The results directly support the hypothesis that polar boundaries significantly modulate electrocaloric behavior by facilitating local nucleation and diffusion-driven growth during the AFE–FE transition, replacing an abrupt transformation with a progressive one. This mechanism stabilizes mixed phases near the AFE–FE boundary and markedly widens the operating temperature range for negative ECE, particularly in nanodomains with high boundary density. Although peak ΔT can decrease at moderate fields when boundary density is very high, the dramatically expanded temperature window is advantageous for practical refrigeration cycles. The constructed temperature–electric field phase diagram clarifies why mixed-phase stabilization occurs in polymorphic domains but not in ideal stripe domains. The observed commensurate-to-incommensurate AFE evolution near Tc and the transition to PE above Tc further imply that PZO-based systems could realize sequential negative and positive ECE, enabling broader, tunable cooling ranges. Generality is supported by PTO simulations showing that polar boundaries similarly promote domain switching at lower temperatures in ferroelectrics, broadening positive ECE operating ranges and illustrating that boundary engineering (via defect dipoles, doping, or nanostructuring) is an effective, material-agnostic strategy for ECE optimization.

This work refines a temperature–electric field coupled AFE phase-field framework for PZO-based materials and elucidates how polar boundaries control AFE–FE transition pathways and negative ECE performance. By engineering domain structures from stripe to polymorphic to nanodomain states (increasing boundary density), the operating temperature range of negative ECE is substantially widened while tuning the ΔT magnitude. Simulations yield a peak ΔT of −13.05 K at 84 kV/cm for AFE nanodomains and, notably, a broad operating range of about 75 K (402–477 K) with ΔT > 0.1 K at 42 kV/cm. In the same field, an operating window of ~75 K with a maximum ΔT ≈ −4.57 K is demonstrated. The phase diagram confirms stable mixed-phase regions near the AFE–FE boundary in polymorphic domains, and the temperature-induced evolution from commensurate to incommensurate AFE near Tc suggests potential for sequential negative–positive ECE in PZO. Extension to PTO shows boundary engineering also broadens positive ECE ranges in ferroelectrics. Future work should explore systematic boundary-density control (via doping, defect dipoles, and nanostructuring), integrate stress and electric loading into thermodynamic modeling where omitted, and develop design strategies that combine negative and positive ECE for wide-temperature-range, high-performance solid-state refrigeration.

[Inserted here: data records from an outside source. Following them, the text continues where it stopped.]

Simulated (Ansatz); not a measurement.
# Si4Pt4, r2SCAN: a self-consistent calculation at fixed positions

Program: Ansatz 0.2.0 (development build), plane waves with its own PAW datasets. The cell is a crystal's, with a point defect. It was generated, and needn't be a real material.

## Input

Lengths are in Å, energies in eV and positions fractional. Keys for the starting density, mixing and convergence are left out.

• The study is primarily simulation-based; electrocaloric metrics are obtained via the indirect Maxwell method using simulated P–T data rather than direct calorimetry.
• In the thermodynamic (Landau) modeling used for verification, applied stress and electric field were neglected for simplification, which may limit quantitative accuracy under coupled loading.
• Doping and compositional inhomogeneity are approximated by a spatially varying potential function and random defect dipoles; this idealization may not capture all microstructural complexities of real materials.
• Periodic boundary conditions and finite simulation cell sizes may constrain domain morphology and boundary statistics relative to bulk samples.
• Material parameters (e.g., Landau coefficients and fitted temperature dependences) are specific to PZO-based systems and may require recalibration for other compositions; experimental validation of predicted ΔT and operating ranges under identical conditions would strengthen generalizability.